4.5. Beyond Lists#

Functionals like map and fold are not restricted to lists. They make sense for nearly any kind of data collection. For example, recall this tree representation:

type 'a tree =
  | Leaf
  | Node of 'a * 'a tree * 'a tree
type 'a tree = Leaf | Node of 'a * 'a tree * 'a tree

4.5.1. Map on Trees#

This one is easy. All we have to do is apply the function f to the value v at each node:

let rec map_tree f = function
  | Leaf -> Leaf
  | Node (v, l, r) -> Node (f v, map_tree f l, map_tree f r)
val map_tree : ('a -> 'b) -> 'a tree -> 'b tree = <fun>

4.5.2. Fold on Trees#

This one is only a little harder. Let’s develop a fold functional for 'a tree similar to our fold_right over 'a list. One way to think of List.fold_right would be that the [] value in the list gets replaced by the acc argument, and each :: constructor gets replaced by an application of the f argument. For example, [a; b; c] is syntactic sugar for a :: (b :: (c :: [])). So if we replace [] with 0 and :: with ( + ), we get a + (b + (c + 0)). Along those lines, here’s a way we could rewrite fold_right that will help us think a little more clearly:

type 'a mylist =
  | Nil
  | Cons of 'a * 'a mylist

let rec fold_mylist f acc = function
  | Nil -> acc
  | Cons (h, t) -> f h (fold_mylist f acc t)
type 'a mylist = Nil | Cons of 'a * 'a mylist
val fold_mylist : ('a -> 'b -> 'b) -> 'b -> 'a mylist -> 'b = <fun>

The algorithm is the same. All we’ve done is to change the definition of lists to use constructors written with alphabetic characters instead of punctuation, and to change the argument order of the fold function.

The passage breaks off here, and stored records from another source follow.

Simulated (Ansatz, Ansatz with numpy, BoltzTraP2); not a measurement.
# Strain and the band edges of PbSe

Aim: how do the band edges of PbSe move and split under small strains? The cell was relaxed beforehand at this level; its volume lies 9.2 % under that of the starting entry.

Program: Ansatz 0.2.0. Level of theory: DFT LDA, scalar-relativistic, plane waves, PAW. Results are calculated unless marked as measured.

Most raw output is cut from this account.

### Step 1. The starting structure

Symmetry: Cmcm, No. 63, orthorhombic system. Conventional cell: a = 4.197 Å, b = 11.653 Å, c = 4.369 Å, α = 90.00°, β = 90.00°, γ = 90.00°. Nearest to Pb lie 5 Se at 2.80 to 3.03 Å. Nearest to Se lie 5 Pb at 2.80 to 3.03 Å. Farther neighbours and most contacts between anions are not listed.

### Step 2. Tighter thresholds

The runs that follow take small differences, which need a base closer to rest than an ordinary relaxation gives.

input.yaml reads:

For trees, we’ll want the initial value of acc to replace each Leaf constructor, just like it replaced [] in lists. And we’ll want each Node constructor to be replaced by the operator. But now the operator will need to be ternary instead of binary—that is, it will need to take three arguments instead of two—because a tree node has a value, a left child, and a right child, whereas a list cons had only a head and a tail.

Inspired by those observations, here is the fold function on trees:

let rec fold_tree f acc = function
  | Leaf -> acc
  | Node (v, l, r) -> f v (fold_tree f acc l) (fold_tree f acc r)
val fold_tree : ('a -> 'b -> 'b -> 'b) -> 'b -> 'a tree -> 'b = <fun>

If you compare that function to fold_mylist, you’ll note it very nearly identical. There’s just one more recursive call in the second pattern-matching branch, corresponding to the one more occurrence of 'a tree in the definition of that type.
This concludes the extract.